The scheduler, as illustrated in Figure 1, is dependent on a method for predicting generated renewable energy, and a method for predicting workload resource usage. These predictions are used by the scheduler to determine how to place the tasks on machines. The amount of available wind energy is predicted using a support vector machine for regression (SVR), and is used to determine the number of machines that can be powered by the predicted energy. Then, the task requests are placed on machines based on the resource availability (remaining CPU capacity) on the machines, and on the latency sensitivity of the tasks. The latency sensitivity is a measure of how sensitive the task is to time delays, and in this work this is indicated by a number between 0 and 3, where 3 is the most latency sensitive. Data centers handle workloads consisting of a variety of different jobs, which again consist of one or more tasks. Different data centers handle different workloads; some only deal with HPC workloads, for example, data centers at scientific institutions. Other commercial data centers handle a variety of different computing tasks, including tasks for web services and other enterprise tasks [22]. The tasks can have different constraints and dependencies for hardware and software on machines, and have different priorities based on their time sensitivity and importance (revenue generating vs. non-revenue generating, essential for web services vs. non-essential maintenance jobs). There is no established classification of data-center workloads, but in this work the data center workload is separated into three different groups based on latency sensitivity: high-performance-computing (HPC) workloads, enterprise workloads and interactive workloads. These groups have low, medium, and high latency sensitivity, respectively.
Three different versions of the workload scheduler are presented here. Two of these are clairvoyant with respect to task resource usage (CPU utilization), meaning that the scheduler knows in advance how any task will utilize resources during its processing. The purpose of the two clairvoyant algorithms is to establish a best-case scenario, where each task usage is known at the time of placement. This means that the scheduler is guaranteed to not oversubscribe the machines at any time, and thus creates an optimal placement strategy. The results from these schedulers are used to evaluate the prediction-based scheduler. One of the clairvoyant versions takes the availability of renewable power into account when placing the low-latency-sensitive tasks, while the other takes no power into consideration, but attempts only to pack the tasks into as few machines as possible. The last version is non-clairvoyant with respect to both task usage and power availability, and uses a feed forward neural network (FFNN) to predict task CPU usage and duration, which then is used to determine the placement of tasks on machines. The number of available machines at each time is predicted by a support vector machine for regression (SVR).
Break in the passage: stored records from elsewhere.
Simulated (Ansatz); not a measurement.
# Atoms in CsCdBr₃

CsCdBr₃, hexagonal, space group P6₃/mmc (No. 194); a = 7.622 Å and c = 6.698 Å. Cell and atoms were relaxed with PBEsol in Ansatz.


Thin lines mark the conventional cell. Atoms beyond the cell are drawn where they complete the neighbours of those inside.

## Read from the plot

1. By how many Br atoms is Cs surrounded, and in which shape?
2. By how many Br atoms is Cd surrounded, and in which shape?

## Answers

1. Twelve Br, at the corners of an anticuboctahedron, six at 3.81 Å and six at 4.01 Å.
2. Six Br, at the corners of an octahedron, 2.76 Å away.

3. Workload Scheduling Algorithm

The goal of the scheduler is to increase the amount of renewable energy used, and to increase the efficiency of the data center overall. This is achieved using two different approaches. First, the scheduler creates an energy-agile workload, by separating the tasks into categories based on latency sensitivity. In this manner, the least latency sensitive tasks can be postponed to when little or no renewable energy is available. Second, the scheduler predicts, on arrival, what resources a task will use, and for how long. The idea is that, by doing so, the tasks can be placed on fewer machines, since less overhead is needed (in data centers, overhead is the excess capacity on the servers. The servers spend most of the time in the 10–50% utilization range ([23], p. 75)). With fewer machines in operation, we can utilize a low-power state on the rest of the machines, leading to a higher efficiency overall. In an ideal world, the scheduler would know in advance how much energy would be available at any time, and the quantity of resources each task would use at any point during execution. In this case, the scheduler could place tasks on as few machines as possible, and still make sure that no machine was ever running over capacity. This is the approach taken by the two clairvoyant schedulers, and presents the best possible distribution of tasks. Since this is not the case in reality, the last presented scheduler attempts to achieve an optimal result by using predictions. The results from the non-clairvoyant algorithm are compared to the clairvoyant algorithms, in order to evaluate its performance.
Real-world trace data from a Google data center are used for the experiments in this work [24]. No considerations other than CPU usage are taken into account when placing a task on a machine. For the sake of simplicity, we suppose that the bottleneck resource is the CPU capacity, which is a common assumption in the literature [25,26]. Furthermore, according to the adopted power model in this paper presented in Section 3.4, the CPU usage is the most central factor for estimating the energy consumption of a server.
The goal of the workload scheduler is to use as much renewable energy as possible, while still meeting time restrictions. The tasks marked as highly latency sensitive will always run on arrival, while the tasks that are less time-sensitive, are free to defer to a later time.
We first develop a clairvoyant baseline algorithm that attempts to fit the tasks into as few machines as possible, in order to reduce idle and low utilization on machines, thereby increasing the efficiency of the data center. This algorithm presents the optimal case for task placement without energy considerations. Then, we expand the scheduler to be power-aware, so that energy considerations are made when placing the lower latency sensitive tasks. In this way, we create an energy-agile load that follows the supply of renewable energy while still trying to pack the tasks into as few machines as possible. This algorithm presents the optimal case for task placement with energy considerations. In the non-clairvoyant version of the scheduler, we introduce a mechanism for predicting a task’s usage and duration, in order to deal with the fact that, in real world scenarios, the usage pattern is not known to the scheduler in advance.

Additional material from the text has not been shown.